Like some demented looney tunes character, our glorious Race Discrimination Commissioner Dr Tim Soutphommasane has opened a free speech Pandora’s Box with his determination to find racism where none exists.
Disgustingly, he virtually begged the public to take offence at Bill Leak’s brilliant and thought-provoking cartoon depicting a wayward indigenous kid and his less-than-ideal Dad. It remains to be seen whether such deliberate incitement is of itself worthy of retaliatory legal action. After all, if the Race Commissioner takes it upon himself to solicit for business via social media, he is surely every bit as guilty of promoting racial division as those he seeks to condemn. Arguably, by using his taxpayer-funded authority and ‘moral’ firepower to suggest a piece of work may be ‘racially’ offensive to Aboriginal Australians, he not only encourages people to find it so, but worse, via his imprimatur stirs up racial resentment where perhaps none previously existed. As Chris Merritt wrote in the Australian: ‘He… seemingly prejudged those complaints, which raises doubts about whether the commission itself can now deal fairly with this affair’. This is a disgrace. Dr Soutphommasane must be stood aside and this investigation dismissed out of hand.
For lovers of our precious Western, liberal, enlightened freedoms, it’s time for the gloves to come off. The attack on Bill Leak’s freedom of creative expression from our own authorities comes hard on the heels of death threats made earlier in the year to him by Islamist terrorists. Both are equally unacceptable. We must ask ourselves: are we in Australia really prepared to stoop to the Islamic level of banning or silencing ‘offensive’ political cartoonists?
As they say in the classic cartoon capers, three strikes and you’re out, bud! We now have three shameful examples of state power being used to intimidate and trash the reputations of white people who dare to express any criticism whatsoever of indigenous Australians. First came the 18C assault on Andrew Bolt, with its Orwellian findings and banning of certain articles, and it is regrettable in hindsight that the defendants in that instance chose not to appeal. Even then, the comic-book nature of 18C prosecutions was clear, with Justice ‘Mordy’ Bromberg having to rely in part on his interpretation of the ‘tone’ of Mr Bolt’s writings in order to find against him. From Shakespeare to Voltaire, the corpses of great Western minds must have been spinning in their graves. But if the Bolt case was a farce, the subsequent assault under 18C on a bunch of white QUT students, who’d objected to being denied access to a room on the basis of not being black, is a sick joke. Three kids and their families are now being gravely abused by the state; the ‘lucky’ ones were the others who coughed up five grand apiece to escape the possibility of being labelled ‘racist’. A grotesque form of – quite literally – blackmail.

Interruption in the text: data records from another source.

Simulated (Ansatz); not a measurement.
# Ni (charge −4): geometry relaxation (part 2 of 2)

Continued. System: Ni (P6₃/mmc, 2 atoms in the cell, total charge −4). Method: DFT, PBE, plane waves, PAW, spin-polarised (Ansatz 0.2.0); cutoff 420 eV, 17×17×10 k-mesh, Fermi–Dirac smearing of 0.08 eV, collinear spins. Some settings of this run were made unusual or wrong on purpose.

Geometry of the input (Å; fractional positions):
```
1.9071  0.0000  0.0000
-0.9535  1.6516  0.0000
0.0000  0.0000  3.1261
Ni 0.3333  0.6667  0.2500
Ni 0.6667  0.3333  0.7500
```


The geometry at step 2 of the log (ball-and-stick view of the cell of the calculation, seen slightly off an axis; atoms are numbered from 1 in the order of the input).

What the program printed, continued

Even if the QUT students are found innocent, which clearly they must be, nothing will make up for the blight on their young lives, their careers and the intolerable stress that has been placed upon them and their families by this vile action. If they are found guilty, we are no longer living in a free society, and every white Australian must accept that they are no longer free to voice any opinion whatsoever on anybody of any other racial group. It’s that simple, and that stark.
When Canada’s Mark Steyn faced a similar attack under similar legislation, the Canadian public got behind him and the end result was that the legislation was repealed. Every decent Australian must now rally behind Bill Leak, and at every opportunity mock and ridicule the Wile E. Coyote villainy of Dr Soutphommasane and his ACME human rights trap. Leak’s cartoons are a healthy part of our national debates. He’s a great artist; some would say genius. Moreover, he’s a hard-working family man with everyday responsibilities. He, and they, don’t deserve to be crushed by ideological bureaucrats manipulating an unjust law.
Over 2,000 Speccie readers have already signed James Allan’s online petition agreeing to never vote Liberal again until 18C is amended or repealed.
Malcolm Turnbull famously won his long battle for free speech in the ‘Spycatcher’ case that made him a household name. Bravely, and correctly, Turnbull also stood up for Bill Henson’s right of creative freedom when that artist was under attack. He must now do the same for Bill Leak.